Phone interview/Quora/Data Scientist/proceed to onsite interview

Ask about how do you rank the questions&answers of Quora’s feed. How do you use machine learning to build a model to do that? What is recall vs. precision? After you develop the model, how do you use A/B testing to show that your algorithms work better? How to do power analysis? What is power? A comprehensive test of ML and A/B testing.

Onsite interview/Quora/Data Scientist/rejected

The onsite starts from 10:15 am to 3:30 pm. The first 15 mins is an office tour.

The first interview is data practical, which consists of two questions. The first one is a question about data manipulation and the second one is about doing an A/B test on the data.

The second interview is about A/B tests and product intuition. Asked about assumptions behind different tests. What if the data is not normally distributed? Why the data is normally distributed? How do you design an algorithm to decide when you should send out the email? Think about the features you are gonna use and watch out for correlated variables. How do you deal with correlated variables? Regularization vs. tree-based models.

The lunch is mostly about selling themselves to you, letting you ask questions about the team and the company.

The third interview is about different kinds of metrics and how do you do the random splitting for A/B testing. There are a lot of detailed questions about why use this metric, why not using this metric, and if the approach is problematic, how do you solve it.

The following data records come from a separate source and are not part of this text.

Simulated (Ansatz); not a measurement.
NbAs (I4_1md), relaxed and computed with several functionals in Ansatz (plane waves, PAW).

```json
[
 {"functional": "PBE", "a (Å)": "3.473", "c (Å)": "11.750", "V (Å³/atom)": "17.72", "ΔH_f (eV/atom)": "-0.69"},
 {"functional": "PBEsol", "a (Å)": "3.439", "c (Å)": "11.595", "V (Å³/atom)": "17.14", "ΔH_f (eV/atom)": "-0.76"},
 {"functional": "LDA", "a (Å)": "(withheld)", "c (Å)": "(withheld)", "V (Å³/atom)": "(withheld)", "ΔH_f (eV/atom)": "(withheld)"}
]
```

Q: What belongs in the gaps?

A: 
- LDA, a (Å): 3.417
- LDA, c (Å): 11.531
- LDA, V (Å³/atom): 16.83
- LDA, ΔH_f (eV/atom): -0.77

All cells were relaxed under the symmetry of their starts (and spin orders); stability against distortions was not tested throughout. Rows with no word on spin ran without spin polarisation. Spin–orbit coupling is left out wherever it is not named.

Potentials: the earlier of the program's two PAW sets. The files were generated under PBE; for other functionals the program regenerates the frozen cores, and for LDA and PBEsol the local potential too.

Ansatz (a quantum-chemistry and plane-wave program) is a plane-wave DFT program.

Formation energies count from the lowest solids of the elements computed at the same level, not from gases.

The fourth interview is a coding problem. Given a large integer stored as a string, how do you come up with a function to do multiplication?

The fifth interview is behavior based. What is the biggest mistake you have made and what have you learned from it? Tell me about a time you break a rule. Tell me about one of the projects you have worked on.

After the interview, I felt that I did not do so well and I am not a good fit for the position. If you have an extensive background in stats, then you should consider Quora’s data science team, which is separate from the ML team.

I got rejected within two business days. I love the product and the team, they are moving really fast in the process, which I really appreciate. The entire onsite interview process is rather seamless.

Technical Assessment + phone screen with HR/CarMax/Senior data scientist/No response after two months. 

The technical assessment has nothing related to data science. Most of the questions are just reading graphs and some percentage calculations under a time limit. I did not get to finish all the questions. I felt that the questions are appropriate for a business analyst.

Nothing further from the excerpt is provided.